Disaster Recovery Standard Operating Procedure (SOP)¶
Platform: Smartsapp Scope: Kubernetes clusters running PostgreSQL via StackGres, with Velero for cluster backup and restore Audience: Platform / SRE / Infrastructure operators Last updated: 2026-02-08
1. Purpose¶
This document defines the standard operating procedure (SOP) for responding to incidents and performing disaster recovery (DR) for:
- Kubernetes clusters
- PostgreSQL databases managed by StackGres
The goal is to ensure predictable, repeatable, and safe recovery from infrastructure or data failures with minimal ambiguity during incidents.
2. Recovery Philosophy (Read This First)¶
Core principles:
-
Clusters are disposable
-
We do not repair broken clusters in place
-
We restore into a new or clean cluster when needed
-
We restore data, not disks
-
PersistentVolumes are not migrated
-
PostgreSQL data is restored using StackGres backups and PITR
-
Disaster Recovery ≠ High Availability
-
This SOP assumes minutes–hours RTO
-
Zero-downtime failover is out of scope
-
Backups must live outside the cluster
-
Object storage (S3 / MinIO) is the source of truth
3. Tools & Responsibilities¶
3.1 Tooling¶
| Tool | Responsibility |
|---|---|
| Velero | Backup & restore Kubernetes objects and PVC metadata |
| StackGres | PostgreSQL backups, WAL archiving, PITR |
| Object Storage (S3/MinIO) | Durable backup storage |
| Git (Helm/GitOps) | Desired cluster and app state |
3.2 Operator Responsibilities¶
Operators are responsible for:
- Declaring incident severity
- Choosing the correct recovery path
- Executing restores safely
- Communicating status updates
4. Incident Classification¶
4.1 Infrastructure Incidents¶
Examples:
- Kubernetes cluster deleted or unreachable
- Control plane failure
- Multiple node loss
- etcd corruption
4.2 Data Incidents¶
Examples:
- Accidental DELETE / UPDATE
- Bad migration
- Application bug corrupting data
- Partial data loss
4.3 Combined Incidents¶
Examples:
- Cluster loss + data loss
- Failed upgrade affecting DB and apps
5. Standard Response Flow (All Incidents)¶
-
Stop the blast radius
-
Freeze deployments
- Disable CI/CD auto-deploys
-
Pause write traffic if required
-
Identify incident type
-
Infrastructure-only
- Data-only
-
Combined
-
Choose recovery path (Sections 6–8)
-
Communicate
-
Internal status update
- ETA and impact assessment
6. Infrastructure Recovery (Kubernetes Cluster)¶
6.1 When to Use¶
Use this procedure if:
- The cluster is lost or unrecoverable
- Control plane integrity is compromised
6.2 Important Assumption: MinIO¶
MinIO running inside the cluster is always assumed LOST during infrastructure disasters unless explicitly proven otherwise.

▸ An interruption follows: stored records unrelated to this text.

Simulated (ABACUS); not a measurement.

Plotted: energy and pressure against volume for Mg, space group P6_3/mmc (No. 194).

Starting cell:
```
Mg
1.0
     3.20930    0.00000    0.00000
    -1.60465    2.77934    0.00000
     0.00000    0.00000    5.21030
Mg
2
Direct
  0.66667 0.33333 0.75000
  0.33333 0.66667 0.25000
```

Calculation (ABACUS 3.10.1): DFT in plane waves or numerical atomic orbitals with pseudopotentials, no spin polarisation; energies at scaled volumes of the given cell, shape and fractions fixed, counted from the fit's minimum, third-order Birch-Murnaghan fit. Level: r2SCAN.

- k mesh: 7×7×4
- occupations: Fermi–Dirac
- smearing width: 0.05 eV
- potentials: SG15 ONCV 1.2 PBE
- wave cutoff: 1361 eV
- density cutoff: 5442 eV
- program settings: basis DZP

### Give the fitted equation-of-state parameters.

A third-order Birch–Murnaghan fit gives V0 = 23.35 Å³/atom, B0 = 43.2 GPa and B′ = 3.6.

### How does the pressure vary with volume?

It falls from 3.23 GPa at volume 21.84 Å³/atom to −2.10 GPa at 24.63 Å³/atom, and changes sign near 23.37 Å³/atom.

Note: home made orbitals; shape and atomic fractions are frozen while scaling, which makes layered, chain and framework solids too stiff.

- Do NOT attempt to recover or reattach old MinIO PersistentVolumes
- Do NOT trust in-cluster MinIO as a backup source
- The offsite object storage copy (AWS S3 / DigitalOcean Spaces) is the source of truth
6.3 Procedure¶
-
Provision a new Kubernetes cluster
-
Same Kubernetes version (or compatible)
-
Networking and storage configured
-
Deploy MinIO as a fresh, empty installation
-
Do not attach previous volumes
-
Configure credentials and buckets
-
Restore MinIO data from offsite storage
-
Validate presence of:
- Velero backups
- PostgreSQL base backups
- PostgreSQL WAL archives
-
Install Velero
-
Point Velero to the restored MinIO buckets
-
Restore Kubernetes objects
-
Restore namespaces, CRDs, Deployments, Services
-
Exclude PostgreSQL restore at this stage if data incident is suspected
-
Verify cluster health
-
Nodes Ready
-
Core services running
-
Proceed to database recovery if needed
7. PostgreSQL Recovery – Latest State¶
7.1 When to Use¶
Use this if:
- Cluster was lost
- Data itself is known to be correct
7.2 Procedure¶
-
Create a new StackGres Postgres cluster
-
Restore from latest successful backup
-
Wait for restore to complete
-
Validate:
-
Database connections
- Schema presence
-
Row counts / basic queries
-
Update application connection strings if needed
-
Resume write traffic
8. PostgreSQL Recovery – Point-in-Time Recovery (PITR)¶
8.1 When to Use¶
Use PITR if:
- Data was corrupted
- Accidental delete/update occurred
- A specific moment before failure is known
8.2 Procedure¶
-
Identify the target recovery timestamp
-
Prefer last known-good application event
-
Create a new StackGres Postgres cluster
-
Enable PITR restore
-
Specify recovery timestamp
-
Monitor restore process
-
Validate restored data
-
Confirm corrupted data is absent
-
Spot-check business-critical tables
-
Switch applications to the restored database
-
Archive or delete the old database cluster
9. Post-Recovery Checklist¶
Before declaring the incident resolved, all applicable sections below must be explicitly verified and checked off.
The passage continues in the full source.